New GPUs will have even wider and faster memory buses than their predecessors, with AMD moving to 384 bits from 256 bits, and Nvidia hopping even further, to 512 bits, in their high end SKUs. But is it more beneficial in the usual graphics tasks, or for the future vector FP math jobs in GPGPU operations?
You must have noticed by now how the next generation of high end GPUs, both AMD 'Tahiti' 7900 series and Nvidia 'Kepler' GK100 processors, have further increased their memory bandwidth and even bus width as well. AMD is now one step up from the 6900 series, with its 256 bit GDDR5 memory bus being widened to 384 bits in the 7900 series coming early next month. The Nvidia GK100, a quarter or two later, will have a 512 bit wide memory bus, a hop from 384 bits seen now in the GTX580 and its Quadro & Tesla brethren. Now, this doesn't seem as complicated a job as widening the CTE over and over again for our LTA here in Singapore, but it is still quite a work, as those wider buses require more pins, power drive and present board layout challenges to get both the speed and width.

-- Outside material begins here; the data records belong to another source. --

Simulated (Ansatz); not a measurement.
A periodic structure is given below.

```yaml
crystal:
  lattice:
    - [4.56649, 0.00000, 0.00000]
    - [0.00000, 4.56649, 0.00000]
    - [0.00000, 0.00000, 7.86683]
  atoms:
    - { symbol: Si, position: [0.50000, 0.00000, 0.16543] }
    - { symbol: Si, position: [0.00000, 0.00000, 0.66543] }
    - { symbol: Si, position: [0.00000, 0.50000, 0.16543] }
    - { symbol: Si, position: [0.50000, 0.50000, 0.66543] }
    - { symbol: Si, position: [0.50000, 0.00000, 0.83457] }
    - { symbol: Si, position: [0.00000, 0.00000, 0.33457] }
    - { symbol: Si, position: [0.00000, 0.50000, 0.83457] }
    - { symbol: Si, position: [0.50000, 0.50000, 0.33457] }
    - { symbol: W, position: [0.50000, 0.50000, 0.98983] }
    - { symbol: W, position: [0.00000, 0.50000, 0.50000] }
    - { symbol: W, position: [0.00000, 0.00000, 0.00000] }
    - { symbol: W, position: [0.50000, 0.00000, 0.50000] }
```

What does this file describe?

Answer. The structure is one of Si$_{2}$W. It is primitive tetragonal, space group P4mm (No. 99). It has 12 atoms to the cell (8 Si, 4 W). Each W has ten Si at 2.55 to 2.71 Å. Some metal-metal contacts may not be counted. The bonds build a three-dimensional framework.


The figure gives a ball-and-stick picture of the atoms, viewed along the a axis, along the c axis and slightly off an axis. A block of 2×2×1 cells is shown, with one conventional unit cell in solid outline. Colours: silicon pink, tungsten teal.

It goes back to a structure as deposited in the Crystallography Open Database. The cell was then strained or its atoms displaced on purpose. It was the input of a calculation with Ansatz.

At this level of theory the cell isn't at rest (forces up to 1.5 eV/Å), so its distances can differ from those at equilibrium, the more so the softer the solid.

Now, the obvious use in graphics, with – hopefully finally – 4K resolution displays coming to the PC world, and the extra refresh loads of stereoscopic 3D, comes to mind. However, the current memory subsystems on high end GPUs actually take quite a good care of that, aside from of course getting higher frame rates with faster memory. What's then the other use then for this width increase?
Well, GPUs have very very high peak FP compute rates, but the real performance in FP-heavy code is greatly affected by the available memory bandwidth. While a game may get a 5% FPS boost from a 33% memory bus width jump, a vector FP run may gain over 20% from the same enhancement, all other things staying the same. So, whatever the vendor's primary intentions are for widening the graphics local memory buses on new GPUs, the extra bandwidth – and yes, extra capacity headroom from being able to add more chips and keep things in local RAM – will have the greatest benefit exactly for GPU compute apps. The impact? More HPC-like stuff running oh so fast on your PC, and more true HPC apps running faster on GPGPU arrays.